Summary
Recognize that our liability, U, is fixed and that the exchange rate, R’, floats.
The city would update a “city exchange rate” automatically every month (without approval of the RA) set to GOM or LL Exchange plus 10%. This will lock in a fixed positive error rate (Equation (5)).
The city will do accounting in both US$ and L$ to satisfy those who want constant numbers, U, and those who want floating numbers, L’.
Details
In our current accounting system the price of land-use fees in US$, U, is transformed to L$, L, using a fixed exchange rate, R.
L = R U ……..(1)
When we collect payments, the land-use fees in L$, L, are then transformed to different US$, U’, via a different, changing exchange rate, R’.
U’ = L / R’ ……..(2)
In this case every value is fixed except the variables with a prime, namely the outgoing exchange rate, R’, and the resulting US$, U’. Because our fees are in US$, the error in collected fees is:
e = 100% * (U’ – U) / U = 100% * R/R’ – 1 ……..(3)

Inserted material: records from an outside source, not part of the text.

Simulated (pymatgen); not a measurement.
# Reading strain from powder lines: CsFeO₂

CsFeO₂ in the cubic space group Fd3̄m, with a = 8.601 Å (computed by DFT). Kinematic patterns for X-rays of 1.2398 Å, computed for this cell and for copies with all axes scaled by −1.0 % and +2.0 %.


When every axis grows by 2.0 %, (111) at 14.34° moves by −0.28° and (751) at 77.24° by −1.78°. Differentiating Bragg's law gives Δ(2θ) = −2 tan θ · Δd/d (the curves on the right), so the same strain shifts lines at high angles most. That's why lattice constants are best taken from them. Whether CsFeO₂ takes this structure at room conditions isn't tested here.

The fixed Nburg rate, R, was set to be 250 L$/US$ plus 10% or 275 L$/US$. The current rate, R’, is 300 L$/US$. Thus our shortfall in moving from U to U’ is:
e = 100% * 275/300 – 1 = -8.3% (variable)……..(4)
The proposed solution is to recognize that the only constant is the liability set by LL in US$, given by U. To do this we simply have to set the exchange rate in Equation (1), R, equal to the GOM rate plus 10%.
R = 1.1 R’
With this our error will be a constant
e = 100% * R/R’ – 1 = 100% 1.1/1 – 1 = 10%
(constant)……..(5)<
This amount would automatically floats without RA approval each month because the city recognizes that our liabilities in U are unchanging.